Why does swirling make alcohol smell stronger sometimes?
Swirling releases all volatiles-good and bad. If a wine is too warm or very high in alcohol, take shorter sniffs and cool the glass slightly by holding the stem and waiting a minute.
What about “See” and “Savor”-am I missing out with only three S’s?
You can add those once you’re comfortable. “See” (appearance) helps with faults and age clues. “Savor” reminds you to track the finish. The three S’s remain your fast, effective core.
Next steps for different situations:
- At a tasting with 10+ wines: spit, sip water between flights, and use the 2-2-10 rhythm. Take one-line notes to avoid palate fatigue.
- At home with friends: pick one white and one red with clear personalities (e.g., Sauvignon Blanc and Rioja). Compare them using the same three S’s so everyone hears how structure and aroma differ.
- If you’re sensitive to strong smells: choose lower-alcohol wines (11-13%) and cooler serving temps. Take shorter sniffs with longer breaks.
- If your glassware is basic: no stress. Any tulip-ish shape works. Just leave headspace and keep it clean and unscented.
- Training your nose: smell your kitchen regularly-lemon zest, black pepper, cinnamon, basil. Naming these outside of wine builds a mental library you’ll recognize in the glass.

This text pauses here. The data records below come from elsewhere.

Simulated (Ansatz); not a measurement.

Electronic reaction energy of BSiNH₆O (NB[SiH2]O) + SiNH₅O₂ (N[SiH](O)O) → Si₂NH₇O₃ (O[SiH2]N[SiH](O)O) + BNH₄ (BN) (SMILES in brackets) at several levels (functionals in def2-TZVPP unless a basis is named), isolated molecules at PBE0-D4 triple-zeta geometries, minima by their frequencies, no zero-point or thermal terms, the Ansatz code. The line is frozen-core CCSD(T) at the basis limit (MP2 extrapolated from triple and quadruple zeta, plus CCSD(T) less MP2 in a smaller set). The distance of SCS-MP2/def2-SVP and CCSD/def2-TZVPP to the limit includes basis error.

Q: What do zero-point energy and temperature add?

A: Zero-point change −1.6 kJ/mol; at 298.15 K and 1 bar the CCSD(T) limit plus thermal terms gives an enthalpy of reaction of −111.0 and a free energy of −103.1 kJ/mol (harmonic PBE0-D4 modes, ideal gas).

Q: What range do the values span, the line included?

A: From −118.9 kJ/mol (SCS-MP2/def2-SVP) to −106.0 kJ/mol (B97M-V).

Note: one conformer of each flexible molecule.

Credibility snapshot: Wine education bodies like WSET and the Court of Master Sommeliers organize tasting into appearance, nose, and palate; sensory science from UC Davis shows aroma drives most flavor perception; and AWRI research explains why some people detect peppery notes more intensely. The three S’s wrap these truths into a simple habit you can use anywhere-from a casual dinner to a formal tasting.
One last nudge: don’t chase poetry; chase clarity. Swirl to wake it up, smell to map it, sip to understand it. Repeat across different styles and your notes-and your enjoyment-will get sharper fast.